PORTLAND, Maine — In Wednesday night’s World Series-clinching 6-1 win over the St. Louis Cardinals, the starting third baseman for the Boston Red Sox was 21-year-old Xander Bogaerts, and one of the relievers used by manager John Farrell was 25-year-old Brandon Workman.
Both were rookies and started the season with the Double-A Eastern League Portland Sea Dogs.
Seventeen of the 25 players on the Red Sox World Series roster either played for the Sea Dogs at some time in their careers or did an injury rehab stint with the team.
Lefthander Drake Britton also started the year with the Sea Dogs (7-6, 3.51 ERA) and eventually pitched for the Red Sox (1-1, 3.86 in 18 games), but he wasn’t on the postseason roster.
Bogaerts played 56 games for the Sea Dogs, hitting .311, before being promoted to Triple-A Pawtucket, where he hit .284 in 60 games. He was called up by the Red Sox and hit .250 in 18 games.
He supplanted Will Middlebrooks at third during the American League playoffs and wound up hitting .296 over 12 games, including the World Series. He scored nine runs, knocked in a pair, drew six walks and had three doubles and a triple. He committed one error.
Bogaerts went 5-for-21 in the World Series (.238).
Bogaerts played in the 2009 Senior League World Series at Bangor’s Mansfield Stadium for Aruba.
Workman appeared in 11 games for the Sea Dogs and posted a 5-1 record and a 3.43 earned run average. He was called up to Pawtucket (3-1, 2.80) and then to the Red Sox (6-3, 4.97 in 20 games).
The right-hander made seven postseason appearances for the Red Sox and didn’t allow an earned run over eight and two-thirds innings. He gave up seven hits, struck out four and walked three, and he capped his season with a perfect eighth inning on Wednesday night, retiring all three hitters he faced.
The Texan was 0-1 in the World Series, allowing three hits and an unearned run over three and a half innings.
“We’re proud of those guys,” said Sea Dogs assistant general manager Chris Cameron. “They were pretty impressive. They handled themselves like seasoned veterans. We knew they had good careers ahead of them, but we didn’t expect to see them in the World Series. But by the end of the season, they had key roles.”
“It’s nice to know what goes on here helped,” said Sea Dogs President Charlie Eshbach. “Not only did Bogaerts start at third, he looked like he belonged there. And Workman was terrific.”
“This is a testament to the Red Sox organization, the way they draft players, and the way they develop them,” said Cameron. “Bogaerts is a young kid. He just turned 21. But he showed no fear. It was almost as if he didn’t realize the magnitude of the situation he was in. He went out there with ice water in his veins and got the job done.

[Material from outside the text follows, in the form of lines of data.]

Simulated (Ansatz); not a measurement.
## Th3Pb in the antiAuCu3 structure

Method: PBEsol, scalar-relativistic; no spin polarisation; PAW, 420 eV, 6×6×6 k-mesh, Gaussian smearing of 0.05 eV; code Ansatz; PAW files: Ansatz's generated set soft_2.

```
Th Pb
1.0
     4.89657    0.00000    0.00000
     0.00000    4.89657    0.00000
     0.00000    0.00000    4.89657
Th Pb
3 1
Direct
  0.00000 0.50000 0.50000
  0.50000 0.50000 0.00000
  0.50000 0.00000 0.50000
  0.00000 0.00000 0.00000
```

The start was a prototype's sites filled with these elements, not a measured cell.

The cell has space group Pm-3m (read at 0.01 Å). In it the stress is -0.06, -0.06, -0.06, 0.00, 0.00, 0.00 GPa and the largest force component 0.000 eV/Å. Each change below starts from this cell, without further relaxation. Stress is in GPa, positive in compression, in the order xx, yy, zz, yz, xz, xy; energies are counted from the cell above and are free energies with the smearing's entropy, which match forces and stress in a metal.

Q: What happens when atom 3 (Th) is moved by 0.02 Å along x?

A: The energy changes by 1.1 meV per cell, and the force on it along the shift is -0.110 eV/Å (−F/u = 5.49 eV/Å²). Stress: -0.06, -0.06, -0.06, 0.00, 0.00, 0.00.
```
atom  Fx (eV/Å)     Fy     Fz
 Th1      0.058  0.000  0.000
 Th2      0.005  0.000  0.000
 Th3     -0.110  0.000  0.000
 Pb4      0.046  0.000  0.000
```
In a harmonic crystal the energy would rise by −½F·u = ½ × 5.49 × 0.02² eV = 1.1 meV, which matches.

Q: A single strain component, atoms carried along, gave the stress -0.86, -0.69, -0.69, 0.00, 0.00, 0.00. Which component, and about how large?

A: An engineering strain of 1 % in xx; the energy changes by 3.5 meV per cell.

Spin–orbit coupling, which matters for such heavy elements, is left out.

“His skill level is above and beyond anyone else his age at that level,” added Cameron.
Cameron said Workman exhibited a “great fastball with a lot of life on it.”
Cameron and Eshbach said the Sea Dogs should reap some of the benefits through increased ticket sales and merchandise sales.
“What is good for the Red Sox is definitely good for us,” said Cameron. “People will want to know who will be the next [Sea Dogs] player to make an impact on the Red Sox and they’ll come to see them.”
The Sea Dogs will begin selling tickets for next season at Hadlock Field 9 a.m.-3 p.m Saturday.
Orlando Cabrera, who was the starting shortstop on the Red Sox’s 2004 World Championship team, will sign free autographs from 9-11 a.m.
“You probably couldn’t have better timing than that. They won the World Series on Wednesday, and we begin selling tickets on Saturday,” said Eshbach.